First, how long has it been in the bottle? How long did you chill it prior to cracking it open?
 
More time on both of those can make a difference, I think it may really be too early to judge the beer. Was this the northern brewer recipe, or one of your own?
 
Northern brewer recipe. I'm just learning the basics right now but since I started I can't keep my fermented empty. Lol kind of got hooked quick. Just bottled a dark cherry stout n I'm bottling a blonde ale in a few days
 
I would trust the recipe and give it a little more time. Also once you have a bit of a pipeline built up, start letting your batches stay in the fermenter about 4 weeks, it will make a difference.

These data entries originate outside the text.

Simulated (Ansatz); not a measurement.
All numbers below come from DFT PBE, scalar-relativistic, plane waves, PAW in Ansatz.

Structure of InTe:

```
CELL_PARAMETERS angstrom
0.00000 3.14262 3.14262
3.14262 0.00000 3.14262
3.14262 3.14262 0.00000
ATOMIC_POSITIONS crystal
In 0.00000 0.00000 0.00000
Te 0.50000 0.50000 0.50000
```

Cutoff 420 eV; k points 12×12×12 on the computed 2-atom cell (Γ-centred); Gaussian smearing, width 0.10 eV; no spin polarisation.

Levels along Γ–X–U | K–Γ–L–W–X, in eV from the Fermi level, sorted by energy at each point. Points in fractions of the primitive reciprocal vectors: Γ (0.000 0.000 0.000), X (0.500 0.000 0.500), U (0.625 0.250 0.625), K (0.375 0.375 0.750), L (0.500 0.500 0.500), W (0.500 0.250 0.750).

I was the same way when I started, brewed almost weekly.
 
Doesn't the yeast produce off flavors if it sits in the fermenter too long? I fermented a week then transferred to secondary for a week prior to bottling
 
Doesn't the yeast produce off flavors if it sits in the fermenter too long? I fermented a week then transferred to secondary for a week prior to bottling

There are lots of threads debating this all of the forums. Most of the debate has to do with clarity rather than flavor though. You'll find a different opinion on this from just about everyone that answers.

I mix it up depending on whether the batch gets any dry hops or post fermentation flavoring and depending on if I'm harvesting yeast.

I usually do four weeks in a primary if I'm not dry hopping or harvesting, two weeks if I am. Totally up to you man.

You know what's cool about this hobby? It's not that costly (except time) to make a batch. You can try several batches both ways and decide for yourself which one you prefer. You definitely won't mess up your beer doing a 2 week primary/2week secondary or a full 4 week primary.
 
If the beer is left on the yeast for a little after it is done fermenting, the yeast will then go back and consume some of their undesirable bi-products they create during fermentation. The amount of time you would need to leave beer on the yeast to have negative effects is often debated, but it is safe to say it is greater than the 4 week period.

I go standard of 4 in the primary, sometimes if I am dry hopping I will go 3 and move it to secondary for the 4th to dry hop, sometimes I will just throw the dry hops in the primary right at week 3 for a week.